When I picked up a young adult novel from the library a few weeks ago, I thought I knew what to expect. It seemed like what my sister and I call “YA fluff”; a typical teen romance story. But as I started reading the book, Once and For All by Sarah Dessen, I realized that there were some more complex themes underlying the story. First of all there’s nothing wrong with just a classic teen romance story. But I think it’s worth noting that so many YA stories are more than that.
This book, for example, dealt not only with love, but loss (spoiler alert coming up). As the story goes on, we learn that the main character Louna’s previous boyfriend was killed in a school shooting. This alone made the book so much more than a fluffy romance story.

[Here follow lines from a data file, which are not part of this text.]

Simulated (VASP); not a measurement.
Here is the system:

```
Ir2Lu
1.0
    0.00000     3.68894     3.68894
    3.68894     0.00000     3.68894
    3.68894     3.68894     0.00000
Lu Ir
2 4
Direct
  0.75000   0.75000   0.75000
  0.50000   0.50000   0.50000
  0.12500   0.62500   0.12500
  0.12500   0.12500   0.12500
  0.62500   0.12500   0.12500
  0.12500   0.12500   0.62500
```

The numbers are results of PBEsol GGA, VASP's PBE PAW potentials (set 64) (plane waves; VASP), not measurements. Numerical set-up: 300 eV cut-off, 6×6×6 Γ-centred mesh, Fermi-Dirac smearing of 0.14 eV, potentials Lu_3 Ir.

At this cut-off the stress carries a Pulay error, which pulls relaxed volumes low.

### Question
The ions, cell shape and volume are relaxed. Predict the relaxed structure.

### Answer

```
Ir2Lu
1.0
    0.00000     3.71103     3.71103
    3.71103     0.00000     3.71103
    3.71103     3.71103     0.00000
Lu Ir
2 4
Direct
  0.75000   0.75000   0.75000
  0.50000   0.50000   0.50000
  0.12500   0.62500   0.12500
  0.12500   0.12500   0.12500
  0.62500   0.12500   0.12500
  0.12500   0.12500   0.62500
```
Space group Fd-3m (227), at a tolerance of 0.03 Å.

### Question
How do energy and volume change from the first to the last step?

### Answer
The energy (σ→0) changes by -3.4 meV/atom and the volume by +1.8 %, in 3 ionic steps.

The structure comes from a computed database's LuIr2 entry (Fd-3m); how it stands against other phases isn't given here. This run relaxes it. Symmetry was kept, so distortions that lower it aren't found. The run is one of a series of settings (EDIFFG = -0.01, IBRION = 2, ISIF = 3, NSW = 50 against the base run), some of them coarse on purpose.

Two other YA books I’ve read recently, Windfall by Jennifer E. Smith and To All the Boys I’ve Loved Before by Jenny Han, are also about more than romance. The former is the story of a teen boy who wins an enormous lottery; it asks thought-provoking questions about luck, money and philanthropy. The latter is a layered story of family, the bond of sisters and high school. These are no small themes; and they are ones which are, in my opinion, fascinating to readers of any age.
That young adult books are intricate, woven stories about much more than romance is nothing new to most YA readers. I have noticed, though, a tendency in older teenagers to wrinkle their noses at the idea of reading YA books. Why is this some people’s reaction? It may have something to do with the fact that our society seems to deem anything that teenagers, teen girls in particular, enjoy to be frivolous and trivial. YA books centred around romance are just one example of this; but of course, the books are about more than romance because (another spoiler alert) teenagers care about other things as well.
My high school librarian used to say that people enjoy reading books with characters a few years older than they are. I definitely feel strange at times reading YA, when characters are entering high school for the first time and I’m in university; I think this is why, at one point, I stopped reading a lot of YA books. I started reading more adult books, like thrillers, non-fiction and everything by Jodi Picoult. I don’t remember exactly what made me pick up another YA book, but I’m so glad that I did. My overall reading is so much more diverse now, and I have learned a lot from the YA books I’ve read. In this way, I think I have “reclaimed” YA books; I love reading them now.
There’s a quote by P.J. O’Rourke that says, “Always read something that will make you look good if you die in the middle of it.” This idea, that we should read what we think makes us look good in the eyes of other people, is one that I think we as a society should retire, fast. We should read what interests us, not what “looks good.” Don’t let other people’s perceptions stop you from reading YA novels; and if you think you’ve outgrown the genre, consider giving it another chance. You might be surprised!